The AURA Data Store: An Overview
By searchguy on Apr 03, 2009
Paul said some pretty nice things about The Explaura today. He mentioned that I hadn't talked much about the backend system architecture, which we call the AURA Data Store (or just "the data store"). This is something that I will be talking about in future posts, but since he mentioned it, I wanted to give you an idea of what the AURA data store is like.
Here's a snapshot of our data store browsing and visualization tool (click for the full sized version):
You can see that the data store has almost 2 million items in it.
These are the actual artists along with items for the photos, videos,
albums and so on. Along with that are about 1.2 million
attentions. An attention is a triple consisting of a user, an
item, and an attention type. So, for example, if we know that a
particular user listened to a particular artist then we would add an
attention for that user with the item corresponding to that artist,
and an attention type of
The layout of the visualization tool gives you a pretty good idea of the layout of the data store. At the top level there are data store heads, which is what clients of the data store will use for adding and fetching items and attention and for doing searches in the data store.

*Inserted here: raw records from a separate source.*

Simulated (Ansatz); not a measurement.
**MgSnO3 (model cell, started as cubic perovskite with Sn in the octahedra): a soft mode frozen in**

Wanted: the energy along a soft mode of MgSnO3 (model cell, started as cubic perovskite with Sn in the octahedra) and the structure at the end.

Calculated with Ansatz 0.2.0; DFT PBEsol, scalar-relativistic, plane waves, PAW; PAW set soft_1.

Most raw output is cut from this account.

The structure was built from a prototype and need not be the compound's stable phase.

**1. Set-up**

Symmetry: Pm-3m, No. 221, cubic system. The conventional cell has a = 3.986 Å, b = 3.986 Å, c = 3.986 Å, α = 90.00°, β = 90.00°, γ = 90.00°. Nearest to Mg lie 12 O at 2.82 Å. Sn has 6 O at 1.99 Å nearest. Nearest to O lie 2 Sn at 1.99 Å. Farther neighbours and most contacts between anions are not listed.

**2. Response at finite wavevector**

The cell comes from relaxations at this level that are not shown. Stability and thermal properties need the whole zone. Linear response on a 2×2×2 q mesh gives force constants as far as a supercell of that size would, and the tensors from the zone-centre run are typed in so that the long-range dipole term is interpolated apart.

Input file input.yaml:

The data store heads talk to the second level of the data store, which is composed of a number of partition clusters. Each of the partition clusters manages a number of replicants (currently that number is 1, but stay tuned throughout the summer), which is meant to provide for scalabilty and redundancy in the data store.
Each replicant is composed of a BDB key-value store and a Minion search index. BDB is responsible for storing and retrieving the item and attention data and Minion is responsible for almost all of the searching and all of the similarity computations.
The addition of the Minion search index means that the AURA data store is a little different from typical key value stores because it makes it possible to ask the kinds of queries that a search engine can handle (e.g., find the artists that contain the word progressive in their Wikipedia bios, find artists whose social tags are similar to a particular artist) as well as the kind of queries that a traditional key-value store can handle (e.g., fetch me the item with this key.)
We refer to this data store as a 16-way store, because there are 16 partition clusters and 16 replicants. Each of the boxes that you see in the visualization represents a JVM running a chunk of the data store code. We use Jini in combination with our configuration toolkit to do service registration and discovery. It's all running on the Project Caroline infrastructure, and we'll be migrating it to the new Sun Cloud offering as soon as we can.
In our load tests, a data store like this one was capable of serving about 14,000 concurrent users doing typical recommendation tasks (looking at items, finding similar items, adding attention data) with sub-500ms response time at the client.